The Sushi Syndrom
In our work at the Virtual Happiness Institute we believe that we’ve found what makes people unhappy online. It’s not information overload. Information overload simply doesn’t exist. But there is something that we call the Sushi Syndrom. The tendency to eat it all, when you should really be picking one or two? Let me explain this by the way we look at email.
From mail to email
When you entered the job market, mail was fysical. It came in, once or twice a day. And it came in small packages or in envelopes. When the pile on your desk became too high, you hired an assistant. Or you welcomed a new colleague.
Nowadays, mail is digital. You simply can’t see that the pile is getting bigger and bigger. And there’s no way on earth that you will get an asssistant. If you’re lucky you’ll get an out –of-office assistant when you go on holiday.
But because you think that you should nail each and every email, that you should log every blog or that you feel that you need to read every tweet, that’s what makes you perceive an information overload.

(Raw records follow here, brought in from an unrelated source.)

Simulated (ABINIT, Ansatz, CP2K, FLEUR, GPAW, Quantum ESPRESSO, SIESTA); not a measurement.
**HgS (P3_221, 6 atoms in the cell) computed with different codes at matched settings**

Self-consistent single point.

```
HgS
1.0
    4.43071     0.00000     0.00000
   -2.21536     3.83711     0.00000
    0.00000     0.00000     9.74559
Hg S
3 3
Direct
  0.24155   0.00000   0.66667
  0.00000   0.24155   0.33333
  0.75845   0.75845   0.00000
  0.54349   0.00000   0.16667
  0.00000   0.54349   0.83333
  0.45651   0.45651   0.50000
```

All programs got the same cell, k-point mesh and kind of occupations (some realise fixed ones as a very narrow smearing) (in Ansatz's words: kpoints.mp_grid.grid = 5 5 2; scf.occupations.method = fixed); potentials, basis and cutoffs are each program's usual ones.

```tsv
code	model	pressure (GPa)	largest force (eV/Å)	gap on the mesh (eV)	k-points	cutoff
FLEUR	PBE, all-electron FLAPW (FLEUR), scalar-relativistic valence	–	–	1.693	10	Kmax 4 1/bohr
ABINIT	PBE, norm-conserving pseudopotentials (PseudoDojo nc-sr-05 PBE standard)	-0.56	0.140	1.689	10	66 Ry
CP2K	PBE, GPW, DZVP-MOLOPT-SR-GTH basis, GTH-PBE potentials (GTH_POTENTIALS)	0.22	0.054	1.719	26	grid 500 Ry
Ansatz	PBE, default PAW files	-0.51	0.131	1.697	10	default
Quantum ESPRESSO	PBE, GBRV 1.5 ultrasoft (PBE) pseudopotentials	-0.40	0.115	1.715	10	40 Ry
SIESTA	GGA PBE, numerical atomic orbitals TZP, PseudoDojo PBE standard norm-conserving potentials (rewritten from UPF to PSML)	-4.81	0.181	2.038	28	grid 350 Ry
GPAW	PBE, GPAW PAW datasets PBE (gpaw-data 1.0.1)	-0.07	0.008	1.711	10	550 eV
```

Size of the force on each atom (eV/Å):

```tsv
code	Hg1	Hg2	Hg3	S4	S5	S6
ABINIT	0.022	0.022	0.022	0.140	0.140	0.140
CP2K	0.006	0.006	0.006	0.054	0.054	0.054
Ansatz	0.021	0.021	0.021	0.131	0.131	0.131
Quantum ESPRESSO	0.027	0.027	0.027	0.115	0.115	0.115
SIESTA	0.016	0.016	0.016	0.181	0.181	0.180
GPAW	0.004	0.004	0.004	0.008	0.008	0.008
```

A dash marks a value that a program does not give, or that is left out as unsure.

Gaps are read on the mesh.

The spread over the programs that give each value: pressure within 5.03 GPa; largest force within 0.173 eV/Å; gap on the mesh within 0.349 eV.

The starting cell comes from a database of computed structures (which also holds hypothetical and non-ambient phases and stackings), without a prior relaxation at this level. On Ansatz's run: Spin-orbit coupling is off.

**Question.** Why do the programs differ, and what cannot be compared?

You all have been to a sushi bar right? You have a seat and you see all those gorgeous little sushi rolls pass you by. And once in a while you pick one and enjoy it to the fullest. You don’t enter the bar and start eating everything on the menu. And if you did, you would become sick and definitely would experience sushi overload.
Filters
The solution as you may all know, lies in the use of filters. We don’t need another Facebook, Twitter of Foursquare. We need to use those tools properly. We need digital curators, we need virtual boyscouts and we need a network to guide us.
Education
We’re now in the unique situation that children in classrooms today have access to more information than their teachers do. Yet, these teachers are educating them the way we were taught to use the phonebook. It’s fysical thinking, which means it’s linear and it’s based on an hierarchiy of authority. Where it should be digital thinking, wich makes it asyncronic and based on a network of reputations.
I’m advocating for a digital media literacy that has the same importance as proper diet education.